(12 years, 4 months ago)
Lords ChamberThe noble Lord knows that I always listened and, for the most part, conceded when he made representations on these matters. I have no problem with what he suggested earlier. I was careful not to attack or to try to criticise any particular amendment. The great omission is not the quality or substance of the amendments put forward, but the fact that we have been debating this in a vacuum.
The noble Lord, Lord Pannick, said that there has to be a balance between justice and security. I completely accept that. It is never an easy balance. There have been times in our history where the security situation has been such that we have had to take abnormal measures to constrain or expedite the justice element of that. I accept that it is much more difficult to perceive that today because we do not have a war. However, there is undoubtedly a conflict of sorts, which is a threat to the people of this country. What if—and I hope to God it is an “if”—something happens which could have been prevented by the exchange of intelligence of which we were not in receipt because we had not maintained trust? I do not just mean the trust of the United States but of all our allies. The great tragedy that was avoided in August 2006 involved intelligence sharing not just between the United States and ourselves but on a much wider basis. Two and a half thousand British citizens were at risk in that single event.
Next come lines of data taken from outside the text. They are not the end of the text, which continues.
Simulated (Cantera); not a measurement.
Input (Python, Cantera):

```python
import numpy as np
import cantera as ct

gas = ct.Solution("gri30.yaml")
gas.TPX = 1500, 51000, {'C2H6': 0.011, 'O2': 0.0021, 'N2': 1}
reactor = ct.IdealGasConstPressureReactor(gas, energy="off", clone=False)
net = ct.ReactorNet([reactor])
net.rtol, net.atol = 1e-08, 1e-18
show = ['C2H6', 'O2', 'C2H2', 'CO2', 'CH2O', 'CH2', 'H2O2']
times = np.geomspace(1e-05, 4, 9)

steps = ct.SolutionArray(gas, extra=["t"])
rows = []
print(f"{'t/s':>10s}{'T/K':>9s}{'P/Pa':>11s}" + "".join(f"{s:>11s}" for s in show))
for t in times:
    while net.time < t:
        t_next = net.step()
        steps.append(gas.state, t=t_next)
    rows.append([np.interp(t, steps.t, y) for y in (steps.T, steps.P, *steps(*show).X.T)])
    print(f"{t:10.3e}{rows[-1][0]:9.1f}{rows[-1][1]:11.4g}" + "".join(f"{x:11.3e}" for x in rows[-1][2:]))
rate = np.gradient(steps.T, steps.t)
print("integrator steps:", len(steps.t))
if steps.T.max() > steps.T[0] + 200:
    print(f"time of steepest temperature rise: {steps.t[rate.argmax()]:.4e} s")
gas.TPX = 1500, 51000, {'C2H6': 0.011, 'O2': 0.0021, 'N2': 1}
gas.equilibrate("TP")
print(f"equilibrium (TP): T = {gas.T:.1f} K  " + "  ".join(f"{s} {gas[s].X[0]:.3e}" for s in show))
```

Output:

All I ask is that noble Lords and colleagues bear that in mind, so that we do not approach this purely from the position of legalism or legal principles. These principles are extremely important; certainly, do not abandon oversight. However, recognise that lying behind the proposals brought by the Government is a motivation which I at least—having been there and seen it with one or two other noble Lords who are here today—judge more benevolently than some of the critics of the Government.
Does the noble Lord accept that most of the amendments debated so far have been resisted by the Government not on the basis that they would undermine national security but rather, as I understand it, because they are unnecessary safeguards?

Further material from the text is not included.